In their efforts to cross the road these poor animals get hit by passing cars and inevitably leave a smell that, as the old southern expression goes, would knock a buzzard off a gut wagon. I actually have a skunk living in my backyard. When I take the trash out at night I’m always fearful that she’s going to be standing by the garbage can cocked and loaded.
The potency of skunk stench travels a great distance. When I ride over their carcasses on the highway the odor oozes into my car and remains for several miles. The power of a skunk’s particular smell has the capacity to linger in your nostrils for an uncanny amount of time.
My friend, Eddie, once had a pet skunk named, “Pierre” (although it was a girl). He tells me that Pierre was one of the best pets he ever owned. He found her when she was 6-8 weeks old and had the scent glands removed. Pierre was housebroken and trained to walk on a leash. He kept her for two years before getting married. However, his wife-to-be put great pressure on him to find Pierre a new home. Pierre spent the rest of her days entertaining children at elementary schools as part of a traveling zoo.
If you’ve ever viewed a skunk up close (preferably in pictures), you’ll likely agree that they’re adorable little animals. I’ve pondered recently why God would create something that appears so sweet yet give it a scent that will scar you for life. A few days ago that familiar smell seeped into my car once again; as the odor lingered God reminded me of a few things.

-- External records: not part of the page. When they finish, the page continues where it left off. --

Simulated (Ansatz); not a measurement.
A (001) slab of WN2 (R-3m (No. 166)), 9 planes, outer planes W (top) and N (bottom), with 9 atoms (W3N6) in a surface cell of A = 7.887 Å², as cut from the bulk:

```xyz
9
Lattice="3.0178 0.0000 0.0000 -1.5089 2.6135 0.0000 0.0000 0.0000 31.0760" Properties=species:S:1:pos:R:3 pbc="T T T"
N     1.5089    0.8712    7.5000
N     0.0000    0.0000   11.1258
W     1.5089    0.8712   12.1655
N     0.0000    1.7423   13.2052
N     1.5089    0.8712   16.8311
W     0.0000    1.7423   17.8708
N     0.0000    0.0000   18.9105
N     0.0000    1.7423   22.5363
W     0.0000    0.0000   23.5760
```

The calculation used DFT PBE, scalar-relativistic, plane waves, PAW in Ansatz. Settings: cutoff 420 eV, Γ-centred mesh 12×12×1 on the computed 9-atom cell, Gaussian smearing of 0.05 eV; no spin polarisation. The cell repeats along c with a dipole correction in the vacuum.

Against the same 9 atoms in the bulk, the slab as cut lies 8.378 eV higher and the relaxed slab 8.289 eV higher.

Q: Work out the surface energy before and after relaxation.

Scripture speaks a lot about “smells” and “aromas.” When dealing with unfaithful people God says, “These people are a stench in my nostrils, an acrid smell that never goes away” (Isaiah 65:5, NLT). The Bible suggests a similar idea in 2 Peter chapter two when the Apostle writes about Believers who turn back to sin as “A dog that returns to his own vomit, and a sow, having washed, to her wallowing in the mire.”
All of us are wonderfully made in the likeness of a loving Creator. Every one of us is a much-loved child of the most caring Father in the entire universe. Yet many of us are like the prodigal son before he realizes his need to return home: We smell like a pigsty. We are beautiful in God’s eyes, yet all of us have the capacity to stink. When we willfully choose to live in sin we produce an aroma that reeks in the nostrils of God.
For many the smelly aroma comes from our efforts of self-preservation. We’ve learned to function in ongoing protection mode. Like a skunk, we let off an odor when we try to defend ourselves against what we perceive as a threat. Something presses in on our lives and we lash out, lie, cheat, attack another person, think we deserve something we actually don’t, justify our bad behaviors and habits, and the list goes on. In these moments we produce a scent that not only distances us from the Father, it also separates us from the people we love.
My friends, sin is a serious problem. When it goes unchecked it has the capacity to derail our lives in a way that leaves us dead on the inside. Without God, the aroma of death lingers. We’ve all been affected, which means we’ve all smelled like a dead skunk in God’s nostrils at one time or another.
Like Isaiah, our very best efforts are like filthy rags compared to the righteousness of God. In other words, we don’t deserve the goodness and mercy of God because of our stench. We often live in denial of the fact that we have the potential to smell like a skunk carcass lying on the side of the road. Denying the potential to smell like sin means one likely think more highly of themselves than they should. This is a dangerous way to live.
At the end of the day we all smell like road kill without Jesus. Paul says in 2 Cor. 2:14-16, “Thanks be to God, who always leads us in triumph in Christ, and manifests through us the sweet aroma of the knowledge of Him in every place. For we are a fragrance of Christ to God among those who are being saved and among those who are perishing; to the one an aroma from death to death, to the other an aroma from life to life…”
Wow! In Christ, we are called to manifest His sweet fragrance everywhere we go. That means the Kingdom of God is touching down everywhere we stand. Now, when I smell a dead skunk I think about the fact that I’m dead to myself, yet alive in Christ. Without Jesus we stink in the nostrils of God, but IN HIM we’re a sweet savor unto the Lord. Let people smell the fragrance of Christ being manifested through your life everyday.